I felt something heavy strike the back of my head. Eleven-year-old Victor pushed past me, half-running, half-falling out of the doorway of La Terraza, the abandoned building where he and dozens of other street children in the small Salvadoran town of Quezaltepeque gathered to smoke crack and sniff shoe glue out of Gerber bottles.
Trinidad was right behind Victor. At 44, she was a frequent presence in the bus terminal, known for beating those close to her when she deemed it prudent, for stabbing when she found it necessary. That day, she was very drunk. Her hair was uncombed, and her eyes flashed punishment. Her wooden pole cracked against my skull, but it was not me she was after.
I had met Victor four months earlier, in a bare shelter run by a group of recovering addicts. Filled with a sense of divine inspiration and invested in a strategy of "tough love," these men beat Victor frequently and chained him up to keep him from escaping. I had come to the shelter to conduct research on street gangs, innocently believing that in describing violence, I could bring about its solution. Victor had been dragged there against his will.
He won me over with his startling honesty, with an inexplicable tenderness that shone from his wide eyes. He said he thought his 12th birthday was imminent, but malnutrition and drug use gave him the size and grace of a much younger child. I asked him one day what he thought his future held. He said he hoped he would live with his family again but that he also expected he might get shot. Two months after I arrived, he fled the shelter.
I found him in La Terraza. He slept there alongside teenage girls who prostituted themselves for baby formula for their children and crack for their nightmarish addictions. Victor would pull a section of cardboard into one garbage-strewn corner and huddle there, breathing in glue fumes until he fell asleep.
Victor knew La Terraza well. But in his haste to escape from Trinidad that afternoon, he miscalculated. He tripped on a crumbling strip of sidewalk and fell.
Victor attempted to lift himself to his feet. He fell. He tried again to stand up, and this time Trinidad's half-crazed brother, Meme, grabbed the boy's thin shoulders and held him fast. Trinidad's stick lifted and fell, lifted and fell, striking Victor's body with quiet thumps. He screamed for help, his voice flooded with desperation as he raised his hands in front of his face to block the blows.
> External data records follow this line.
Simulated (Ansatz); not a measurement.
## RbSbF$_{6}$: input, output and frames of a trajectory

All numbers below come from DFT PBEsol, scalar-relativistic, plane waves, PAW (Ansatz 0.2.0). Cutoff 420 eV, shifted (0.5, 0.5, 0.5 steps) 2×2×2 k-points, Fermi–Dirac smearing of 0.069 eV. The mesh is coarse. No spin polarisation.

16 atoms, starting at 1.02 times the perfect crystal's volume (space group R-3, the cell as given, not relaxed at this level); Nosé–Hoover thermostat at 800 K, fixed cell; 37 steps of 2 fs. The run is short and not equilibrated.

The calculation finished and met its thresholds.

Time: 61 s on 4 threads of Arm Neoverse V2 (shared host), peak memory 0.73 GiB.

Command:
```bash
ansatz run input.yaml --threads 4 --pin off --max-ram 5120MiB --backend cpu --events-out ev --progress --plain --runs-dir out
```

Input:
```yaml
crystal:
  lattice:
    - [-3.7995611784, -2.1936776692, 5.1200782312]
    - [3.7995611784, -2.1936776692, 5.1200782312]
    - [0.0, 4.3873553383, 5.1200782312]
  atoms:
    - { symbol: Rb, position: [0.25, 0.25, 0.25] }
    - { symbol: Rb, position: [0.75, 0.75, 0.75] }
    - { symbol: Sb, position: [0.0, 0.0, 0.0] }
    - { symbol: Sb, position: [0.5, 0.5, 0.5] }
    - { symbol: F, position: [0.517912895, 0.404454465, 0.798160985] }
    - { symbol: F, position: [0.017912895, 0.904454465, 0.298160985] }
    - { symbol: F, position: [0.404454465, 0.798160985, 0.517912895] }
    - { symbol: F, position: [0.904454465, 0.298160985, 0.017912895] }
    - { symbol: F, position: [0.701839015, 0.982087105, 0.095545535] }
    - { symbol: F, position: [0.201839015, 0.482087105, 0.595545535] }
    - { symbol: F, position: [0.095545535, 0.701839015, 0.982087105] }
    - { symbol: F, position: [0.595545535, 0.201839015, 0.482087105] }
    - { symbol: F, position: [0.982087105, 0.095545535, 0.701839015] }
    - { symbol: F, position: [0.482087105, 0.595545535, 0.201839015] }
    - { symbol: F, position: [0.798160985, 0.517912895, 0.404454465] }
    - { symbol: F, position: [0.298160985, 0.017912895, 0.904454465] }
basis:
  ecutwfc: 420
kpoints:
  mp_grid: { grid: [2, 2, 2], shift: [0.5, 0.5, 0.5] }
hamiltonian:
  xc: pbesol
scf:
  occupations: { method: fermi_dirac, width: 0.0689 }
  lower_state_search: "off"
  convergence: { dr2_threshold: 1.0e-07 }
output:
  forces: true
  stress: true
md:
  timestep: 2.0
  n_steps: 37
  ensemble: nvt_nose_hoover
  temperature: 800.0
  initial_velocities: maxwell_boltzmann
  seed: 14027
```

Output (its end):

I had known his life was filled with violence. Victor had taken me to the cardboard shack by the railroad tracks where his overweight mother stuffed several small children with tortillas while his father eked out a living selling ice cream and crack. They must have loved Victor. But his father beat him hard, and his mother chained him up. Victor did not go home often.
I stood in the doorway of La Terraza and tried to persuade Trinidad to stop.
"Leave him alone," I begged her, but there was no authority in my voice. She believed Victor had stolen 60 cents from her. She had a mission.
I dodged the stick in an attempt to reach Victor. Trinidad swung again, missing me but connecting with the little boy's shoulder. When she finally stopped, Victor curled in a ball, sobbing. His battered right shoe dangled from Meme's limp hand.
I gathered the crying child into my arms, grabbed the shoe and marched away with a throbbing desire only to protect him. In the months to come, Victor would beg me many times to adopt him, and I would offer him all the rational, empty reasons why I could not. But that afternoon, I swore to myself that nothing, no one, would harm this child again.
I carried him 30 yards, staring straight ahead, until Victor swallowed his last sob and asked me, in a small voice, to put him down. I looked around. Everyone was watching us.
He took the dirty shoe, sat down on the curb and shoved his foot into it. With the back of a grimy hand, he wiped his tears away. Then he stood, straightened his shoulders and walked back to La Terraza.
My heart broke as I watched him go, and I squinted to keep tears from spilling down my cheeks. I had come to this town with the notion that I could matter. But in that moment, as Victor trudged back to face his tormentor, I had to turn away.
"It makes sense that God gives you more," Victor said to me five months later, on one of the last afternoons we shared together before he disappeared into the capital to run errands for drug dealers. "It is because you are such buena gente (a good person)," he continued.
I asked him if he thought that God didn't love him as well.
"Not as much," he said, "because I am mala gente." I looked into his eyes and told him that no god could delineate the world in such blind terms. Victor shrugged and trudged toward the railroad tracks. As I watched him walk away, I knew he didn't believe me.
I still wish I could have given him a better answer. Now I remember that there is no strength as humbling as that of a little boy who wipes away his tears, stiffens his shoulders and walks back alone into a world steeped in violence that is, nonetheless, the only place that claims him.
Jocelyn Wiener is a Times staff writer.